SMSF Audit – TREND 1
DEATH OF A SMSF MEMBER
After performing many SMSF audits over the years, I have come to realize some recent trends that Accountants, Trustees and SMSF Auditors need to be aware.
In this article I will talk about “death”. It is inevitable and all of us will face death sooner or later whether we like it or not. You might be asking “what does death got to do with SMSF”. Well, quite a lot in fact. Recently I have come across more and more SMSF experienced death to its Trustee or member. For the remaining Trustee, who are NOT aware and NOT on top of their DIY Super Funds, it will be a nightmare to figure out what has happened and what needs to be done to ensure their Self Managed Super Funds are still in compliance.

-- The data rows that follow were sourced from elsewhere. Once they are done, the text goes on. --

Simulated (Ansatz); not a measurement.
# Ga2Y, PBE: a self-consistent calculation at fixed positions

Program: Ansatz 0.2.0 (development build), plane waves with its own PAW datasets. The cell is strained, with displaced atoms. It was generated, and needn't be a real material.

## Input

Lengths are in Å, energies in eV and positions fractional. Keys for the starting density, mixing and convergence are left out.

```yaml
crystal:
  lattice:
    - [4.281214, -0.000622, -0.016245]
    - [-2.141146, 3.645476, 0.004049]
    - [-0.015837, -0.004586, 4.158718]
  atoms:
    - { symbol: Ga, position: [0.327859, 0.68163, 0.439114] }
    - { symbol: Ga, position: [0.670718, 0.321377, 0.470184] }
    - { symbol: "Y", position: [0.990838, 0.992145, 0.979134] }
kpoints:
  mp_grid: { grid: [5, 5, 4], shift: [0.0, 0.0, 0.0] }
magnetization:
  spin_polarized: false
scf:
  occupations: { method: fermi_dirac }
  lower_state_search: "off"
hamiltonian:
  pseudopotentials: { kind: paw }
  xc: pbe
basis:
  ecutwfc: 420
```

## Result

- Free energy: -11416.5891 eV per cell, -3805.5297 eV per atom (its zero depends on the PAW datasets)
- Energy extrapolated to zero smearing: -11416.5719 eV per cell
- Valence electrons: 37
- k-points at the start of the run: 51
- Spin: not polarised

As a SMSF Audit Specialist, seeing such events unfolding and trying to assist the other remaining Trustee figure out what has happened was disheartening. From my perspective, I would definitely NOT want my wife and family to go through this. Conventional wisdom, suggest that all Trustees need to take their responsibilities seriously. Trustees need to know what is happening to their SMSF, and at the same time plan for the unexpected future. To that end the ATO has provided a guide to assist Trustees in discharging their obligations. So to all Trustees, you need to get on top of your Self Managed Superannuation Fund. After all the ATO has provided you with a tax incentive vehicle (through the use of Self Managed Superannuation Fund) to lower your overall personal tax bill. It would be appropriate that all Trustees start asking questions and being responsible for their Self Managed Superannuation Fund.
This article is not a financial advice, and author is Not a financial advisor or tax agent. Please solicit appropriate advise from professionals before making any financial decisions.